Right… so teachers must carefully explain the difference between being in pain and being injured, despite the point being that there are too many interruptions happening for learning/the particular task to be done because these are small children who are not to be treated as adults. But, also, teachers must speak to children exactly as they would speak to an adult…? One would expect not to be this abrupt with adults, because adults wouldn’t need to be told this in the first place. Would you tell an adult to ‘go and wash your hands for dinner’? No, it would be rude and abrupt, but we do say that to our children because they don’t know yet how to behave in certain situations and won’t automatically go and wash their hands.
The reality is, in a busy classroom of 30 6-year-olds, you have to sometimes firmly shut down the interruptions and this kind of instruction usually comes after they’ve already tried the usual range of ‘everybody needs to be focusing on their work’/‘we need to work now, not ask questions’ gentle guidance. If it had been me, he wouldn’t have been given the chance to say it because when his hand went up, I would have asked him: ‘Are you in pain?’ ‘No.’ ‘Are you injured?’ ‘No.’ ‘Do you need the toilet?’ ‘No.’ ‘Fantastic! Hand down then. Now, let’s all get on with our work.’ (Said with a smile.) No reprimands needed, no derailing the lesson, and he’s helped me reiterate my expectations! However, it’s taken me 20 years of teaching to learn to handle things that way - to kindly but firmly take back control of a classroom is really difficult. Many people struggle to get one or two children to do what they ask, but then expect that a teacher can get thirty children to do what they ask every time without ever losing their cool or so much as upsetting them (especially hard when they’re the centre of their parents’ world and aren’t used to being expected to compromise their wants).

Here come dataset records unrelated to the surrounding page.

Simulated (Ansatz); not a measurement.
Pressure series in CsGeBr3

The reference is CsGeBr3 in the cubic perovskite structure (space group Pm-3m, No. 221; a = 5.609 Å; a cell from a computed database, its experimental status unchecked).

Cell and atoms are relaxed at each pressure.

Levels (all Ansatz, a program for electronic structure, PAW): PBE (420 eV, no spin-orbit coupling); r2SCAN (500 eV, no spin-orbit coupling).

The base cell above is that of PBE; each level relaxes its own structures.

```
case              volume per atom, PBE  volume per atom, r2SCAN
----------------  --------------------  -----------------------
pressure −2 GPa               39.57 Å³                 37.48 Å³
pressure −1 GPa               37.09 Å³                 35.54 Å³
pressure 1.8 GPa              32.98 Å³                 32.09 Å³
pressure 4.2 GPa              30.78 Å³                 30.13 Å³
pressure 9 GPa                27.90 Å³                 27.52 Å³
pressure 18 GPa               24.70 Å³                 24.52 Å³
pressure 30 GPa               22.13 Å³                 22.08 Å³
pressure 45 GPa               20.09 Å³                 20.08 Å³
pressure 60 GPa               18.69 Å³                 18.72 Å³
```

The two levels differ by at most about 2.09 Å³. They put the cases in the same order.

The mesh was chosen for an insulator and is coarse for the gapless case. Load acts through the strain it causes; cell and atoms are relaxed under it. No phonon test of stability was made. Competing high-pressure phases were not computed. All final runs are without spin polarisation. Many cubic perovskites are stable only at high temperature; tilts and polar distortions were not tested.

Nobody should be ranting/shouting at a 6-year-old but you need to be very sure that’s what happened first and not just a firm ‘telling off’. OP, I’d be more concerned about his general unhappiness and try to get to the bottom of that - it may need a conversation with the teacher, but it also may need to be a conversation with your child about how school changes each year as you grow up a bit - you need to balance being alert to a genuinely poor classroom environment/serious problems with the teacher(s) and encouraging your son to be resilient when things are just less enjoyable/fun and harder work. Year 2 should still be somewhat relaxed and they are still little so there should be plenty of active learning/crafts/physical activity, etc. but there will also start to be more occasions of quiet/silent work. (E.g. I would ask, when he says they had to work in silence, whether they had been asked to work quietly before the teacher asked for silence? In which case, they probably weren’t managing ‘quiet’, which is subjective, so were asked for ‘silent’, which is clear. That can be a way to build towards more appropriately quiet working. Don’t ask how long they had to work in silence, but instead ask what they were doing when working in silence - you can judge how long the task(s) might have taken. I’d be surprised if they can keep 6-year-olds actually silent for more than 5 minutes at a time unless they’re sat listening to the teacher (and even then!)